Tuesday 3 April 2012

Sharing the Lenten Journey with St David (4) : Finding David's joy in lent

As I have been trying to journey through Lent mindful of St. David's wish that we should 'be joyful and remember the little things'  I have to confess that it is the being 'joyful' bit that I have found most problematical.   You only have to pick up a newspaper to realize that we live in a pretty awful world.  Sometimes it is very difficult to feel joyful.  The more one reflects on the state of the world the more hopeless rather than joyful one feels.   And yet as Christians we are, as St. David reminds us, called to have hope and to be joyful.  As Teilhard said often, to live a life focused on the Sacred Heart is to live a life with faith in the future.   Faith in what? Faith in the love of God - as represented in the Heart of Jesus - as alive and active in creation.  But in Lent, and as we reflect as we approach Good Friday, I find it hard to be joyful.  Lent is not a time for joy. Having said that, however, St. David tells us to be joyful: even in Lent.  Have faith and hope in the future: believe in the power and energy of love.  Be open to joy, and not overwhelmed by a sense of hopelessness.   C.S. Lewis comes to mind on this.  His book Surprised by Joy is all about 'joy' and being a Christian.  Re-reading it recently it is interesting that he describes joy using the German word 'sehnsucht': joy as a intense longing or yearning. It is a tricky word as it is difficult to translate, but it seems to me that it is close to the Welsh word 'hiraeth' which also means an intense longing and yearning for Wales, or for home.  Joy as hiraeth: an intense longing felt deep within the heart for that which is lost or far away.   To be joyful in this sense is to have an intense longing for home - where we belong.  
When we are joyful we somehow feel an intense feeling of what being home, or being complete means. Joy  -as sehnsucht or hiraeth - is a sense of there being a better place, a place where we will feel at home and complete.  I think St. David is asking us to always be in a state of hiraeth and remain open to those flashes and glimpses of joy when we are intensely  aware of our real home.  Hiraeth or sehnsucht is  a longing which calls from deep inside us - from our very heart.   To be joyful is not to walk around smiling and looking like an idiot, but to live  with a sense of the home which is calling us, and which we know is there and waiting for us.   It is this sense of joy which gives us faith, hope and love.

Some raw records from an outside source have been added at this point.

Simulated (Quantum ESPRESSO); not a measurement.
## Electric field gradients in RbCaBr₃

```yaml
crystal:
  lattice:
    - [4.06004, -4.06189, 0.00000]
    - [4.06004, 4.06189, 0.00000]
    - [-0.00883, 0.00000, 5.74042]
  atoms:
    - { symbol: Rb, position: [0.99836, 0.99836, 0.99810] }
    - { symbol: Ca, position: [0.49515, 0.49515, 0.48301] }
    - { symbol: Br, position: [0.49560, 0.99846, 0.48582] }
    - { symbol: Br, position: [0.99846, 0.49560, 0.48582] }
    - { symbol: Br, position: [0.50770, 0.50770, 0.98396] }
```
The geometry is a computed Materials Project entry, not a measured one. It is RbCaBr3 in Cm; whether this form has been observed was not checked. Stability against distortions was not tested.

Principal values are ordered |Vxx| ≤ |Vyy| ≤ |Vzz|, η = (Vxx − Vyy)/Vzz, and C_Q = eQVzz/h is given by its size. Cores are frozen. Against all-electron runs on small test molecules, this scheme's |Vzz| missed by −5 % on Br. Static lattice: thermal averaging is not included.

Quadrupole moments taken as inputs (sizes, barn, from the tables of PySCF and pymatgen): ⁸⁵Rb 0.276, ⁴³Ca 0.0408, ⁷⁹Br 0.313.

When we reflect on the Sacred Heart as as centre of a cosmic energy which is pulling creation towards itself and which seeks a personal relationship with us - the centre and heart of us as individuals - then we too can live joyfully.  The Sacred Heart is the source of our joy - the focus of our deep longing and yearning: our hiraeth and sehnsucht.  This is the joy St. David  asks us to remember.   It is the joy which we find in Francis Stanfield's great hymn:


 O Sacred Heart,
our home lies deep in thee;
on earth thou art an exile’s rest,
in heav’n the glory of the blest,
O Sacred Heart.

O Sacred Heart,
lead exiled children home,
where we may ever rest near thee,
in peace and joy eternally,
O Sacred Heart. 

To be joyful in keeping the faith is to live with this longing for unity with the Heart of Christ.   St. Augustine put it well when he says in the Confessions: 'You have made us for yourself, O Lord, and our hearts are restless until they rest in you.'  Joy is to found in the restlessness of our hearts for the Lord.  With this joy we can, in Teilhard's sense have 'faith in the future': Lent becomes a time for joy.